Despite the Landauer characterization of the sovereign complaints as asserting contamination “as a concomitant part of a regular business activity,” supra at 181, the Georges, relying upon Goodman v. Aetna Cas. & Sur. Co., 412 Mass. [723]*723807, 812-813 (1992), and Nashua Corp. v. First State Ins. Co., 420 Mass. 196, 201-203 (1995), lay stress on a 1980 fire and on a 1983 leachate spill as “sudden and accidental” discharges established on the record. They claim that although these incidents were not mentioned in the underlying complaints,10 these occurrences were known or readily knowable to the insurers, see Terrio v. McDonough, 16 Mass. App. Ct. 163, 167 (1983); State Mut. Life Assur. Co. v. Lumbermens Mut. Cas. Co., 874 F. Supp. 451, 455 (D. Mass. 1995), and caused releases falling within the “sudden and accidental” exception to the pollution exclusion clause.11 We turn to these events.

3. The claimed sudden and accidental releases, a) The landfill fire. In June, 1980, a devastating fire raged out of control at the landfill. The Tyngsborough fire department created a 100,000 gallon holding pond to pump water on the landfill, and estimates indicate that more than twenty million gallons were pumped onto the land. The water level rose, excessive leachate was generated, and contaminants leached into surface and underground waters both on and oif site.
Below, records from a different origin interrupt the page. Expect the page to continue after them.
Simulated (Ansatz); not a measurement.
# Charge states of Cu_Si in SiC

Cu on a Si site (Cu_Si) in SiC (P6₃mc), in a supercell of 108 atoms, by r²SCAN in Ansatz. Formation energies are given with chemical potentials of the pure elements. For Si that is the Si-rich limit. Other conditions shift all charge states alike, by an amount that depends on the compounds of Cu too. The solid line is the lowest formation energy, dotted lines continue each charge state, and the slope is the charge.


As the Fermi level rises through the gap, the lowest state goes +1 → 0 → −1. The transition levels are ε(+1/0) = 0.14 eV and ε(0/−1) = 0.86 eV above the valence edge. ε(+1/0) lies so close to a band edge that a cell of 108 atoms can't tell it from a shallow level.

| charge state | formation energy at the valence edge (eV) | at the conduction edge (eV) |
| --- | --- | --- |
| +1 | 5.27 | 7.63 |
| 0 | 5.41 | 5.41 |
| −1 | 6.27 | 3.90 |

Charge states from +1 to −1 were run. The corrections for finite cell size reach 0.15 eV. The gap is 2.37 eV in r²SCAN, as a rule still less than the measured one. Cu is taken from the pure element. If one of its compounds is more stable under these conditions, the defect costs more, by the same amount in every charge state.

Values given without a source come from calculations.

b) The leachate spill. Because of court orders in the earlier 1976 action brought by the Commonwealth, the Georges installed a system to prevent leachate from migrating from the site. On May 16, 1983, a DEP engineer noticed the malfunctioning of a pump causing overflow of leachate in the collection chamber. He told James to fix the problem, but instead of following acceptable procedures, James discharged [724]*724the leachate into a catch basin from which it flowed into a brook.12

4. The requirements of sudden and accidental. To establish coverage, the Georges have the burden of proving that the releases came within the exception to the pollution exclusion clause. Great N. Indus., Inc. v. Hartford Acc. & Indem. Co., 40 Mass. App. Ct. 686, 690 (1996). The exception requires that the release be both sudden and accidental. Liberty Mut. Ins. Co. v. SCA Servs., Inc., 412 Mass, at 336-337. As interpreted in Lumbermens Mut. Cas. Co. v. Belleville Indus., Inc., 407 Mass. 675, 680 (1990) (Belleville I), “sudden” has a temporal aspect; the release must be abrupt.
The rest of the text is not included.